Copyleft Licensing: Applying GPLv3 Termination to GPLv2-licensed Works

By Eben Moglen | November 27, 2017

Today a coalition of major companies—led by Red Hat and including Google, IBM and Facebook—who create, modify and distribute FOSS under copyleft licenses have committed to the use of GPLv3’s approach to license termination for all their works published under the terms of GPLv2 and LGPLv2.1. Following last month’s statement to similar effect by the developers of the Linux kernel, the world’s most widely-used GPLv2 program, today’s announcement establishes a broad consensus in favor of the “notice and cure period” approach to first-time infringement issues that Richard Stallman and I adopted in GPLv3 more than a decade ago. This adoption of GPLv3’s approach for GPLv2 programs is an enormously important step in securing the long-term viability of copyleft licensing. All computer users who wish to see their rights respected by the technology they use are better off.
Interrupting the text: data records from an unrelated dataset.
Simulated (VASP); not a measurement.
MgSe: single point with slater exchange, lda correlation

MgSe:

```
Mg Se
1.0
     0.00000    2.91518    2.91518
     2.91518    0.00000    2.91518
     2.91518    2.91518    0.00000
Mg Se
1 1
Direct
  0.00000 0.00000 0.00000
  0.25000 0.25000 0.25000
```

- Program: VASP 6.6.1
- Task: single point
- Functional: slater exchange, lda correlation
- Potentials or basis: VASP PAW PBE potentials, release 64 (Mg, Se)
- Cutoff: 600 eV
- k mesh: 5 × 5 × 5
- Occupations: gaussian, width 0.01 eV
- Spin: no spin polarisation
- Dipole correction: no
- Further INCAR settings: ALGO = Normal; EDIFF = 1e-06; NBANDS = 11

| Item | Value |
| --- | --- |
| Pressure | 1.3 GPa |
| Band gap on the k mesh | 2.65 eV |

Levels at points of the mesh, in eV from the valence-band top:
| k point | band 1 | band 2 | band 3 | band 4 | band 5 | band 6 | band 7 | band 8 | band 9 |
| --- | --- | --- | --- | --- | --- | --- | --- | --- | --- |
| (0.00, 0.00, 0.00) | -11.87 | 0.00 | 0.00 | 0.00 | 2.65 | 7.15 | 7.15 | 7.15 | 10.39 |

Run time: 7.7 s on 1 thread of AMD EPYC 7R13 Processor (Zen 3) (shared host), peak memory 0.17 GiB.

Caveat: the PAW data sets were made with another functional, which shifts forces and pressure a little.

GPLv2, which was written by Richard Stallman and Jerry Cohen, is a masterpiece of legal innovation and durability. First released in mid-1991, GPLv2 transformed thinking around the world about the viability of copyright commons, and gave birth to a range of “share alike” licensing institutions, not only for software but for all forms of digital culture. It is still in unmodified use after more than a quarter-century, attaining a degree of institutional stability more often associated with statutes and constitutions than with transactional documents like copyright licenses.

In the early years of free software, building respect for GPL’s copyleft requirements could not have occurred without the automatic termination of the license in the event of breach, as called for in GPLv2 § 4. The leverage created by automatic termination was necessary to prevent parties from exhausting the scant resources Richard Stallman and I had available to ensure compliant distribution of copylefted software.

But by the middle of last decade, when Richard and I began intensive work on drafting, publicly discussing, and promulgating GPLv3, automatic termination clearly posed offsetting risks that reduced its value. The scale of free software’s adoption—orders of magnitude larger than could be forecast in 1991, and in particular the immense adoption of embedded free software in physical devices—made automatic termination a risk difficult to manage. Potentially hundreds of automatically-terminated licenses in a device stack resulting from an inadvertent error in the packaging of the device, and other similar cases, might well drive manufacturers away from copyleft altogether. Hence our decision to adopt a brief “cure period” after notice of first-time infringement, allowing parties to come into compliance without loss of rights to distribute, in GPLv3 § 8.

With respect to GPLv3, this modified termination approach has served well since the adoption of the license in 2007. Problems of “on again, off again” sham compliance have not appeared, because only the first infringement is subject to the “notice and cure period” provision. Negotiated settlement through non-contentious dialogue has remained the primary mode of securing respect for the license’s terms. Few issues of widespread or persistent violation of GPLv3’s terms have been seen, suggesting that the balance struck in GPLv3 § 8 has been at little or no cost to the protection of users’ rights.

The persistence of automatic termination under GPLv2 § 4, however, has caused problems of the types that Richard Stallman and I foresaw last decade. Both opportunistic monetizing and overzealous litigious enforcement have occurred. The perception of “copyright trolling” has created pressure among manufacturers to move away from copylefted programs to “permissively” licensed substitutes. Litigation designed to bring public attention to zealously committed enforcers, but brought on insufficient preparation, has been lost in the early stage for evident inadequacy of proof, thus destroying the reputation for infallible legal accuracy that Richard and I painstakingly constructed over decades. The overall result has been less respect for copyleft.

Anytime a copylefted computer program is replaced in someone’s device by a “permissively-licensed” program, that person loses some of her rights. Pressure against copyleft is now increasingly reducing users’ rights to see crucial source code in the devices that increasingly run their lives.

Moving to GPLv3-style termination for GPLv2 programs will provide better legal certainty for manufacturers and users, without any cost to the rights-protection function of copyleft, as our experience with GPLv3 has shown. The Linux kernel developers, the Free Software Foundation, and other community parties have backed this change. The Linux Foundation has used its influence as the industry’s most important trade association to promote and further it. Now, some of the largest makers and distributors of GPLv2 software in the global IT industry have turned that community consensus into enforceable legal commitments of their own. Red Hat’s involvement in these issues goes back to their presence in the GPLv3 public discussion process, as does IBM’s. Its leadership role in the present coalition is born of long consideration.

I hope that other leading industry parties who use GPLv2 as a license for software they produce will soon join this coalition. By doing so, they will be helping all of us, producers and users, to maintain the health of the copyleft ecosystem. The importance of copyleft in protecting the privacy and other civil rights of users has never been clearer, in the long history of the free software movement and its licenses, than it is right now.